IATI Approaches Overview¶
Word Embeddings¶
Approach¶
Using the Gensim implementation of Word2Vec, Continuous Bag of Words (CBOW) method. Word embeddings represent all the words in a corpus in vector space, where words with similar meaning have a similar vector representation.
Current Status¶
building the Word2Vec model from the IATI activity descriptions (not pre-built model)
Using 300 dimensional vectors, as suggested to be optimal in previous studies: https://nlp.stanford.edu/pubs/glove.pdf
How to use embeddings vectors for document search¶
The challenge is turning the 300 dimensional vectors per word into a document search engine, matching existing documents to search input text.
Possible methods:
Averaging the word vectors per document and also for the search phrase and the matching using cosine similarity.
Using Word Mover’s Distance (WMD), which calculates the minimum cumulative distance between two documents.
Using doc2vec inplace of word2vec.
Option 1 (vector averaging) while not an advanced technique, is a widely acknowledged option and is performant, so being implemented in the code currently. Option 2 (WMD) has proved not performant, taking several minutes to return a search result. Option 3 (doc2vec) could evenutally be the best choice and may be implemented in future.
Packages¶
gensim.models word2vec, doc2vec
Added value¶
Should make a more advanced search engine incorporating synonyms matches to user input search terms
Current challenges¶
Some IATI activity descriptions have few words, with a mean of 17 words per entry after preprocessing.
The suitability of the data before or after pre-processing as a word2vec or doc2vec model training set.
Information Searching - Saliha¶
Elastic Search¶
Approach¶
Elastic search uses Apache Lucene.
according to Lucene scoring formula, a document would be most similar to itself due to the terms with the highest tf-idf.
One of the query functions is more_like_this:
MLT: query extracts text from the input document, analyzes it, usually using the same analyzer at the field, then selects the top K terms with highest tf-idf to form a disjunctive query of these terms.
The fields on which to perform MLT must be indexed and of type text of keyword.
How It works¶
Acquire Raw Content
Build the document
Analyze the document
Specify which part of the text is to be indexed.
Index the document
the documents need to be indexed so that the document can be retrieved based on certain keys instead of the entire content of the document.
the index process is similar to indexes at the end of a book (where common words are shown with their page numbers so that these words can be tracked quickly).

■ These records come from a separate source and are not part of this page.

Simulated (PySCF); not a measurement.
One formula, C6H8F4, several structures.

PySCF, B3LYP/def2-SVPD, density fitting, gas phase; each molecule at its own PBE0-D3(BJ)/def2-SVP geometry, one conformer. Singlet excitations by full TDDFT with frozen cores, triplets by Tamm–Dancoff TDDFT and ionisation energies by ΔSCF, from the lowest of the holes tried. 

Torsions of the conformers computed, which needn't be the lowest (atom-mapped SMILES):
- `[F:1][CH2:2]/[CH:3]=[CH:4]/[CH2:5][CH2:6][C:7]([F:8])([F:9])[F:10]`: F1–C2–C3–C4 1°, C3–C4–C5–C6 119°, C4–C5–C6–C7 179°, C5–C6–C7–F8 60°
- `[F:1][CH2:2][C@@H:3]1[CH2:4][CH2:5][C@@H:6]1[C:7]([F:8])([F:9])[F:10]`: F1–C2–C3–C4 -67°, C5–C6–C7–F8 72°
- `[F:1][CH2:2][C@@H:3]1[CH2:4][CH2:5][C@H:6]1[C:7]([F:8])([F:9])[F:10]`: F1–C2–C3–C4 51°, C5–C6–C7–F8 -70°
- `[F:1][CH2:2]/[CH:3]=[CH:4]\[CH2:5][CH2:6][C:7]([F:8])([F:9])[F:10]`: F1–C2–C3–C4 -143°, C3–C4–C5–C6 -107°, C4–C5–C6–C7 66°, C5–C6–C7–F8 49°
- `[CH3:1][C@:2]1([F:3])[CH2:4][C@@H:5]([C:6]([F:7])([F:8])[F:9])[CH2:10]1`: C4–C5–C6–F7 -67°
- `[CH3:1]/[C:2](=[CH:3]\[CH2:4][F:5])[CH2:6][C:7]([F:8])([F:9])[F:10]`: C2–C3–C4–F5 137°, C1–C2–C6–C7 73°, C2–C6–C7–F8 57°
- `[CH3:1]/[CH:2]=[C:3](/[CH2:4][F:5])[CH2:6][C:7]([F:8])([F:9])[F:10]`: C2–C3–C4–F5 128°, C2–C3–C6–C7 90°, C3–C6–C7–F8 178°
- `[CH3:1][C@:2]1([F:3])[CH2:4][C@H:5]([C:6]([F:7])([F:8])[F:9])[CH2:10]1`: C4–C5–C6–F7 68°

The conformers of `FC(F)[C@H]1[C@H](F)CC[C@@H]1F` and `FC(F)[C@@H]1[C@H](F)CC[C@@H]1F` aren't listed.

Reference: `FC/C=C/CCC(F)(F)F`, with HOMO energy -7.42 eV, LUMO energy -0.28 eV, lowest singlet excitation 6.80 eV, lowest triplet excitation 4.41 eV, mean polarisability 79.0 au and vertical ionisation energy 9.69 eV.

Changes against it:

each index is comprised of multiple shards, which are the storage containers for your data.
Once your Index is created your cannot change the number of Primary shards.
Deciding the right number of shards to use¶
How much information you are going to store inside your index
How fast/parallel you want ES to be able to write the data
How much time you will want to wait when ES relocates your shard
Index Mapping (Index Schema)¶
There are the so-called ‘field datatypes’, which define the type of data your field contains. By ‘field’ we are meaning the value of a key inside indexed JSON Document.
If you have JSON document like this:
{
"Name": Travis,
"Age" : 23
}
Each of the fields “Name” and “Age” will have their datatype (part of the Index Mapping).
If you let ElasticSearch choose the mapping for you, always double-check and make sure that the right mappings have been chosen for your scenario. You could easily check an Index mappings, by issuing ES query:
GET /my_test_index/_mapping?pretty
Currently the field data types you are able to choose from, contain:
basic: text, keyword, date, long, double, boolean, ip
hierarchy support: object, nested
special types: geo_point, geo_shape, completion
User Interface for Search
Build Query
prepare a Query object using text which can be used to inquire index database to get the relevant details.
Search Query
Using a query object, the index database is checked to get the relevant details and the content documents.
Common query types
TermQuery, TermRangeQuery, BooleanQuery, PhraseQuery, WildCardQuery, FuzzyQuery (searches documets using fuzzy implementation that is an approximate search based on the edit distance algorithm.)
edit distance is a way of quantifying how dissimilar two strings (e.g., words) are to one another by counting the minimum number of operations required to transform one string into the other. Edit distances find applications in natural language processing, where automatic spelling correction can determine candidate corrections for a misspelled word by selecting words from a dictionary that have a low distance to the word in question.
**Difference between keyword and text data types for storing your data.
Keywords are stored as they are inside the Lucene Index
Keyword can be sued for filtering and aggregations. - that is imporotant if you try to do things liek ‘GROUP By’ or ‘WHERE id = ‘5’”
Keywords can be searched with Term-Level Queries like: range, exists, regexp, wildcard.
Other option:
Can store Geo coordinates inside ElasticSearch.